The Staunchness of a Leader is His Resistance to a Series of Blows
You must be able to stand in an evil day. An evil day is a day when you receive a series of blows. After a leader receives a series of blows, will he still be standing? Do you have staunchness? Can you resist a series of blows? A series of blows is different from a single blow.
Your depth and latitude are what are tested in an evil day. How deep are you? How wide are you? How substantial are you? It is a series of blows that differentiates the boys from the men.
Wherefore take unto you the whole armour of God, that ye may be able to withstand in the evil day, and having done all, to stand.

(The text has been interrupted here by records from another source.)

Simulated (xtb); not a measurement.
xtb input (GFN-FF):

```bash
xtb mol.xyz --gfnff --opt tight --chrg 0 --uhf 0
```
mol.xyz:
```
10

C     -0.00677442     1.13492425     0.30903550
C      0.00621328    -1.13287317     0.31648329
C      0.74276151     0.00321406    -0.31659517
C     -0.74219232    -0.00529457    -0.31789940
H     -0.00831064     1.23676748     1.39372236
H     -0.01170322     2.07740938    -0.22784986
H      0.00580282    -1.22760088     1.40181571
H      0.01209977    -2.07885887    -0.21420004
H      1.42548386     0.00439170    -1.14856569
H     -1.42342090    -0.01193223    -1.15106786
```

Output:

John Wesley continued his preaching and pastoral duties, almost without pausing. He refused to change his preaching and his ministry in spite of the blows he was receiving in his life. John Wesley said, “I cannot understand how a Methodist preacher could answer to God to preach one sermon or travel one day less in a married than in a single state.” A Series of Blows John Wesley's wife complains: Molly complained about her husband's lack of sensitivity to her needs. Molly was starting to feel paranoid. She tried travelling with her husband on the roads. England's roads were not easy to travel; especially the way John Wesley travelled them. After a meeting, while John would exult about spiritual blessings, Molly would complain about the hard beds, the itchy blankets that were too small, and the bed bugs.
John Wesley's wife physically attacks him: According to one of Methodism's travelling preachers, he saw Molly trailing John Wesley by the hair of his head. She had plucked up some of his locks by the roots!
John Wesley's wife accuses him: John Wesley naively encouraged Molly to open any letters that came to their home, when he was travelling. This kick-started another tantrum because John's counselling of women through letters did not change after his marriage. Molly started to imagine the worst. In a particular letter to a woman named Sarah, John Wesley had told his problems with Molly. Molly misunderstood the language John had used in the letter.
John Wesley's wife attacks church members: In a public meeting, John Wesley's wife pointed to this lady called Sarah and called her a “whore.” John Wesley's wife tries to destroy John Wesley's reputation: John Wesley's wife gave some of Sarah's letters to John Wesley to the London newspapers to publish. John responded by listing ten major complaints against Molly.
John Wesley's wife became an evil presence in his house: John Wesley said he could not pray with his wife because he felt that she was daily watching to do him hurt.
John Wesley's wife became stubborn and unyielding: Do not forget that stubbornness is the same as witchcraft. If you are married to a stubborn person you are married to a witch.
For rebellion is as the sin of witchcraft, and stubbornness is as iniquity and idolatry. Because thou hast rejected the word of the LORD, he hath also rejected thee from being king.
-1 Samuel 15: 23
Molly knew that she was not the wife she ought to be for John, but did not want all the blame for their unhappy marriage. John could persuade most women to do right, but he was unable to change Molly. In spite of the series of blows that John Wesley experienced in his marriage, he staunchly pressed on and did the work of God. He set aside his sexual needs and his needs for comfort and pressed on to lay the foundation for the Methodist church.
The summary of the blows to John Wesley through marriage is that John Wesley and his wife, Mary Vazeille were married in 1751, but stopped living together after seven years. They were reconciled for a short period in the 1770s, and then again separated from each other. On their 20th anniversary, Molly walked out and a year later she came back on her own. When he was 73 and she was 67 they separated for the last time. From the beginning till the end, she always felt that people were placing John on a pedestal and her in the gutter. John wrote, “The water is spilt. It cannot be gathered up again.” Two years later, he wrote his last letter to his wife that was a bitter note: “If you were to live a thousand years, you could not undo the mischief you have done.”
People like John Wesley experienced a series of blows in their lives and yet were able to persist with the ministry of preaching, teaching and building the great Methodist Church. Ask yourself: Do I have staunchness? What is my resistance to a series of blows? Your ministry may experience a series of blows and your ability to withstand them is called staunchness.